Do you agree with this?
It’s amazing how many people out there would disagree with this, and always play or argue to “win” in their relationships. If you are one of these people, don’t feel bad, that’s what you’ve been taught…. till now. I’d like to offer a different way of viewing winning and losing in relationships.
There are win-win situations and lose-lose situations, period.
What may seem like a win-lose scenario is actually a lose-lose situation. Honestly, it is- and here’s why….. either you have been able to communicate your needs, interests, thoughts, feelings in a way that your partner is able to understand and appreciate and therefore can relate to and feel OK with (win-win) OR you’ve been such a bulldozer fighting for your way or the highway that your partner may have given in but now feels hurt, betrayed, and unimportant. This is ultimately a lose-lose because now you’ve created a rift in your relationship; you may have won the argument but at what cost?

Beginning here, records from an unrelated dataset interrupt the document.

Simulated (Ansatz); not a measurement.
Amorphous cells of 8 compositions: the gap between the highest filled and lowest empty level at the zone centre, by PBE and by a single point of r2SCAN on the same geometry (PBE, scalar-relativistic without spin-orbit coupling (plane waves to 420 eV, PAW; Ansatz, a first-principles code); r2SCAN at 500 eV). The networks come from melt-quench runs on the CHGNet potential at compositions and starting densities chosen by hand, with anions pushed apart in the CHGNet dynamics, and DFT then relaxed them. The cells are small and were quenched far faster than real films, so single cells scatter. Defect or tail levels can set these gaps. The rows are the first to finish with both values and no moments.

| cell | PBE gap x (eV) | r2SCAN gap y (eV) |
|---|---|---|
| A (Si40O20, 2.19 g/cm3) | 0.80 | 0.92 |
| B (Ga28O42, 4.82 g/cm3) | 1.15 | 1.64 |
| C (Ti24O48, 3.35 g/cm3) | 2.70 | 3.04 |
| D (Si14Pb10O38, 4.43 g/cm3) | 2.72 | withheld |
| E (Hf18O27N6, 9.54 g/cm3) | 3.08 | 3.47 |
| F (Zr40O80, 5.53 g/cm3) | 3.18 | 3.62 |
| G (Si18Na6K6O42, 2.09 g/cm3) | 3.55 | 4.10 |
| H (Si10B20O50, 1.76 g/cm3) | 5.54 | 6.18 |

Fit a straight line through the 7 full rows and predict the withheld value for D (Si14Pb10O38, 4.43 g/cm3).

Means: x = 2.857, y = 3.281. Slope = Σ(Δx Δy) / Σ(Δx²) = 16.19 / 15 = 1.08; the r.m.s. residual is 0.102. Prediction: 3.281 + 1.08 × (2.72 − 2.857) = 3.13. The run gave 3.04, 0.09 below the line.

Like in any partnership, there is no way for just one person in the relationship to succeed or fail without seriously damaging the relationship. For example in a business partnership, you’d have to actively put your needs above your partners in order for your success to be their failure. The same is true in romantic relationships. If you are so focused on your own needs that you neglect your partners needs how long do you think they’ll be able to go without getting their needs met? How often do you think they’ll want to meet your needs? How long do you think any relationship can last when no one is getting their needs met?
Consider this, when you are out to win no matter the cost you may win the argument, you may even win multiple arguments, but eventually you’ll lose your relationship.